On The Grid: An Interview With Anthony Parasole | The Quietus

On The Grid: An Interview With Anthony Parasole

With the gritty techno of his label The Corner, New York DJ and producer Anthony Parasole has lately been attracting attention far beyond his home city. He tells Zara Wladawsky about the changing face of New York's dancefloor communities, and the passing down of club music knowledge

"This and the gym are two most important parts of my day!" Anthony Parasole shouts from his kitchen as he finishes making a fresh cup of coffee. It’s midday in the Crown Heights neighbourhood of Brooklyn, and the DJ, label-owner and producer is starting his day, after working a late shift at his job for one of the city’s major electrical suppliers. He comes back into his front room, a large portion of which is taken up by his studio, and checks his phone. "Hold on a moment, Ostgut want to know when to fly me out before the next Berghain gig. I just gotta check something, and then we can start this."

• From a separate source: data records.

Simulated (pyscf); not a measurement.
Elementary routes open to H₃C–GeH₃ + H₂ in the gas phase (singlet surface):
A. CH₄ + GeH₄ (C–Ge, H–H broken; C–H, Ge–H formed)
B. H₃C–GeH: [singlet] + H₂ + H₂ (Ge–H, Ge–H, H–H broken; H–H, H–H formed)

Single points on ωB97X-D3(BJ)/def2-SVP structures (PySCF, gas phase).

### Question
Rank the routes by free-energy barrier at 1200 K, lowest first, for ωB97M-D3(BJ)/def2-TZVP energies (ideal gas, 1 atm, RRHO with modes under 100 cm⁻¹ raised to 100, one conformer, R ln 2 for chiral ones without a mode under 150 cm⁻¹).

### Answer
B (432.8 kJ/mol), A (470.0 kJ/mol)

To say that Parasole is a hard-working man and juggler of many hats is a bit of an understatement. On top of holding down the grueling hours that his day job commands, his quickly rising DJ star, and recent addition to the Berlin-based Ostgut Booking roster, is taking him to and from Europe at least once or twice a month. His main record label, The Corner, has been a mainstay on many charts and has received a host of accolades since its debut release in May 2012. Deconstruct, which he runs with Levon Vincent and has been responsible for three wonderful, strange house-into-techno releases to date, lies dormant but not entirely extinct. As a producer, he boasts two joint releases on The Corner with Phil Moffa, a 12" on Marcel Dettmann’s label, and finally his Corner-released Quickstrike edits. He’s also hard at work on a number of remixes, which he plays for me throughout our interview. Whatever is in the man’s coffee that he’s currently making clearly means serious business.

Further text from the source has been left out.